As comparisons between Vietnam and President George W. Bush’s Iraq war increase, another sense of deja vu rises with reports the Army will increase troop deployments to Iraq through "at least" mid-2007.
Writes Rowan Scarborough in The Washington Times:
The Army is studying whether to add more combat units to the rotation plan for Iraq and is considering accelerating the deployments for some brigades to meet a top commander’s decision to keep more than 140,000 troops in the country through at least the spring of 2007, Pentagon officials say.

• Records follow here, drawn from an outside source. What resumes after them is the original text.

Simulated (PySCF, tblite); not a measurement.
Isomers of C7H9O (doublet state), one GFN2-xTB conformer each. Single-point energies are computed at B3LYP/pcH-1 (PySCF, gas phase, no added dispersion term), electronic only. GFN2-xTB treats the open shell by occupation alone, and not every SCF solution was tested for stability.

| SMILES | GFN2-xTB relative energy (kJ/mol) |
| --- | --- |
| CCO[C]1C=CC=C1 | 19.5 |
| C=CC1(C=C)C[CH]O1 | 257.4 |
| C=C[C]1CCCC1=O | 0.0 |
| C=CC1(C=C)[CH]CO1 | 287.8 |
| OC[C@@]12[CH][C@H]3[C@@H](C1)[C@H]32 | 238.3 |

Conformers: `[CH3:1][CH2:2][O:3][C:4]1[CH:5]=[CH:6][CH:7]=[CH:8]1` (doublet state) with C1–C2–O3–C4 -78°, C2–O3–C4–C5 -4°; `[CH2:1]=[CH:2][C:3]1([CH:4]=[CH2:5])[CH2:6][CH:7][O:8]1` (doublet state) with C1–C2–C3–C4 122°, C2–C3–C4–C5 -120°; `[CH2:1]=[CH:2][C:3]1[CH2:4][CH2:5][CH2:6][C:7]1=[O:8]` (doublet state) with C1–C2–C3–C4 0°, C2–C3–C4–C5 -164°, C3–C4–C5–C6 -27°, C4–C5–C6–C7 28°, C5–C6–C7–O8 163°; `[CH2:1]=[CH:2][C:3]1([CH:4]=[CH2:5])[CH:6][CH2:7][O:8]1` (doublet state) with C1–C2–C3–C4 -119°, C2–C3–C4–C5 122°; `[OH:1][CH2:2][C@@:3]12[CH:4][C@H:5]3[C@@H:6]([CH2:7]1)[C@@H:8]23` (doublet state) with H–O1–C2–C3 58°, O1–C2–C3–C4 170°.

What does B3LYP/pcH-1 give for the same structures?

Rather than planning for a big drawdown of 30,000 Army soldiers and Marines this year to a level of 100,000, as field commanders had expected, the two services are now trying to figure out how to keep the equivalent of two extra divisions, or 40,000 troops, in Iraq.
Army Gen. John Abizaid, the top commander in the region, said last week he needed to maintain the higher-than-expected level because of increased sectarian violence in greater Baghdad between warring Sunni and Shi’ite Muslims.
The Army has met Gen. Abizaid’s immediate need for more forces by delaying the departure of a Stryker armored vehicle brigade to Alaska and by calling in a fast-reaction brigade combat team from Kuwait. But a longer-term solution may require the Army to look at adding more units to the rotation mix.
"It may accelerate the pace of deployments, or it may mean looking at calling up additional units," said a Pentagon official who asked not to be named.
That option may become reality in November, when the Pentagon is expected to identify units that will go to Iraq next year. Currently, Army units deploy for about a year, then spend one year at their home base before going back to Iraq or Afghanistan. The Marine Corps, which patrols restive Anbar Province west of Baghdad, rotates two expeditionary forces every seven months.
The Army is facing more demand for troops at a time when military analysts say it is nearly stressed to the breaking point.